Two users’ trajectories are randomly selected for analysis, and the results are shown in Figure 4 and Figure 5. The results showed that User 1 and User 2 had 54 and 32 stay points, respectively, with a duration of up to 240 min within a 50-meter range. These long-duration stay points are highly sensitive and likely to include locations closely related to user privacy, such as home addresses or workplaces. The experimental results indicate the necessity for more meticulous protection of long-duration stay points to further ensure user privacy.

4.3.2. Privacy Quality

In the experiment, the average offset distance is used as an indicator of privacy quality. The average offset distance is the average of the Euclidean distances between all perturbed points and their original points, defined by the following formula:

$$AOD={\displaystyle \frac{1}{n}}{\sum }_j^{n}Dis(p,p^{\prime })$$

(18)

where n is the number of trajectory points, $p$ represents the original trajectory point, and $p^{\prime }$ represents the perturbed trajectory point. A larger average displacement distance indicates higher privacy quality.

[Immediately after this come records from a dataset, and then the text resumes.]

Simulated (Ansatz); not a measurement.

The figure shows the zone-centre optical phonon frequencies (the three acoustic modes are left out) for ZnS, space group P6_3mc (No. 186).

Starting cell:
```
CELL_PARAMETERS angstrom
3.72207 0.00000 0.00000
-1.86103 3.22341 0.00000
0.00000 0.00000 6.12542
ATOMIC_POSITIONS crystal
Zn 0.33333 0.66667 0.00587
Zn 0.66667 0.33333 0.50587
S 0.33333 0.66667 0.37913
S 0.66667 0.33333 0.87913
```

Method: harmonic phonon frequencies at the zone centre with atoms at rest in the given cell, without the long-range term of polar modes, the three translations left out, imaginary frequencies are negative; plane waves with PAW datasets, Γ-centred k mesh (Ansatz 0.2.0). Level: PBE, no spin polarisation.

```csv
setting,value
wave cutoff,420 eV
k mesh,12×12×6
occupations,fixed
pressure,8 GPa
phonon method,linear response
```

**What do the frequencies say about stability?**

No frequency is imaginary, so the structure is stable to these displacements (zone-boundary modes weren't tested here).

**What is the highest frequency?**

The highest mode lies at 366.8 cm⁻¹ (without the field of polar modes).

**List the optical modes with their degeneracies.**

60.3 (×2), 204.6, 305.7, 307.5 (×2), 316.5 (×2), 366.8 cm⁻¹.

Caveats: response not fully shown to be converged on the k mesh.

To verify the effectiveness of the proposed scheme, we conducted experimental comparisons with similar schemes based on differential privacy (Geoind [24], TLDP [25], and PTPP [26]). The experimental results are shown in Figure 6. As the privacy budget increases, the Average Offset Distance (AOD) decreases. This is because a higher privacy budget results in less noise being added, bringing the perturbed points closer to the original points, thereby reducing the AOD. From Figure 6, it can be seen that the proposed scheme outperforms the Geoind and PTPP schemes and is comparable to the TLDP scheme, especially performing better than TLDP at lower privacy budgets.

4.3.3. Data Utility

In the experiment, the Root Mean Square Error (RMSE) is used as an indicator of data utility. The formula for calculating RMSE is as follows:

$$RMSE=\sqrt{{\displaystyle \frac{1}{n}}{\sum }_j^n{(p^{\prime }-p)}^2}$$

(19)

A smaller RMSE indicates lower data loss and higher data utility. The experimental results, compared with similar schemes, are shown in Figure 7.

As seen from Figure 7, the RMSE decreases with an increase in the privacy budget. This is because a larger privacy budget results in less noise being added, leading to a smaller average error between the true location and the perturbed location. The experimental results indicate that the RMSE of the proposed scheme is significantly lower than that of other schemes, demonstrating better performance in terms of data utility.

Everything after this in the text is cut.